Thank you for your comments. Very helpful. Please read my next comment.
 
Harold_V said:
If the process in question revolves around melting existing gold with silver, to inquart----guaranteed---the method isn't worth a damn.

Sorry, but that's the way it is.

Reason?

When you electolytically part metals, they are best parted when they are of high purity. Matters not which type of metal you wish to discuss.

I see the logic in suggesting that the gold be alloyed with 75% silver, leaving the gold behind, but in practice there's a couple problems that you have not addressed. One of them is that the gold you'll inquart won't be pure gold----it will be alloyed with copper, silver, nickel and maybe even zinc and cadmium, or some other sacrificial element used to protect the alloy in gold when it's melted.

Net result? The silver that is deposited will be impure---plus the contaminants in the alloy will foul the electrolyte rapidly, drastically limiting it's useful life.

Second problem?
Yep--there is one.

As you remove silver from the inquarted gold, the remaining gold honeycomb will conduct well---eventually isolating the remaining silver and depleting your electrolyte. The operation will slam to a halt, but will start co-depositing copper and palladium (assuming it's present) as it fails.
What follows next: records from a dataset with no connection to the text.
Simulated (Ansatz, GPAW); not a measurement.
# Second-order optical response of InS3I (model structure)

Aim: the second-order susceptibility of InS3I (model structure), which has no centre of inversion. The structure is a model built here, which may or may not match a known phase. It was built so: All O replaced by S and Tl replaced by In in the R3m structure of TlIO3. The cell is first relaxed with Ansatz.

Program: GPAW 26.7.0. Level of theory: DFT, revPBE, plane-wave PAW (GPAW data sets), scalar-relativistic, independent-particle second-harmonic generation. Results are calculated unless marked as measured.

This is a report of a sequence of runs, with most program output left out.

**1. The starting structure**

I do not mean to be rude---but you don't have anything worth protecting---and you can rest assured, others have tried the same thing and failed, just as you will. If you are spending money for a patent, you will be far better served to stop before you have been bled dry. I speak from experience in having tried that very thing with copper. What I learned is that a wise person does not re-invent the wheel when he is not well versed in wheel technology. All too many hair brained ideas appear to be valid ---when in fact they are not----something that escapes you because you don't understand the problems.

One more thing to consider. The industry standard for pure gold is 9995. If your first operation doesn't yield gold of that quality, or greater, it will require further processing. That will pretty much negate any value in using the procedure you outlined----which will yield marginal quality in both silver and gold.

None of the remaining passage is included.